If Joe Paterno were alive today, he'd likely be facing serious legal issues, maybe jail time.
If Joe Paterno were alive today, he'd see first hand his legacy in shambles.
If Joe Paterno were alive today, he'd see the damning effects of his selfish actions on the university he claimed to love and care for so much.
Unfortunately, Joe Paterno is not alive today to see the ruins he left behind and it doesn't sit well with many who want to see justice done to one of the key figures behind what I believe to be the worst sports scandal in history.
Unlike Paterno, the other figure heads involved in the Penn State child sexual assault scandal will get their just due. Jerry Sandusky will rot in jail for his heinous crimes against young boys. Three other head administrators may join him soon for the alleged cover up.
But what about the legendary JoePa? There's been much debate since the release of the Freeh Report that tearing down Paterno's statue in front of Beaver Stadium represents some form of justice.
Maybe it does to some, but I believe it should stand to serve as a daily reminder of the corruption at State College and Paterno's overwhelming power that plagued the Penn State football program.
Moving the statue means moving passed Paterno's transgressions and moving passed the scandal itself. Out of sight, out of mind right? I would hope Penn State doesn't let that happen.
The statue no longer stands for a man of integrity, but a man who turned his back on abused children for the betterment of the football team. This needs to be out in the open so all PSU alums, students, fans, faculty and every college or university in this country can remind themselves to never allow a travesty like this to happen again.

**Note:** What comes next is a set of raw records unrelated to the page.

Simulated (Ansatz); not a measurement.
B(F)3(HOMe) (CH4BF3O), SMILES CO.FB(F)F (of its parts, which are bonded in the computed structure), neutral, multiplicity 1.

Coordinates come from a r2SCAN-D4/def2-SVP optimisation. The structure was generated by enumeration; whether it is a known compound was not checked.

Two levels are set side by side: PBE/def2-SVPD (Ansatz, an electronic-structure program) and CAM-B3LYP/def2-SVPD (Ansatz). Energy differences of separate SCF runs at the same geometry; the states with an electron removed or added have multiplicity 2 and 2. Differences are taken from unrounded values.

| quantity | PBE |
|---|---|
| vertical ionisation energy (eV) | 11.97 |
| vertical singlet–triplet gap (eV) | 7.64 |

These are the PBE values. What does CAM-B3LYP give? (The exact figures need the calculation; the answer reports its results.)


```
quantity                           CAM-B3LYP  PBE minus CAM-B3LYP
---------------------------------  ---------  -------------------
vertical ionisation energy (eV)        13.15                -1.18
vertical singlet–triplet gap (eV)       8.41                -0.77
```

Joe Paterno is gone. A statue means nothing, but moving it puts the focus back on the coach when it should be all about the victims.
The statue was placed there to honor an icon, a saintly figure, the man who built Penn State into a perennial football power. The same impact it has while standing should be the reason it stays, however, for a different reason.
To show how the Nittany Lion king ultimately ended up being nothing more than a cowardly lion at heart. That's justice enough for me. Keep the statue where it is.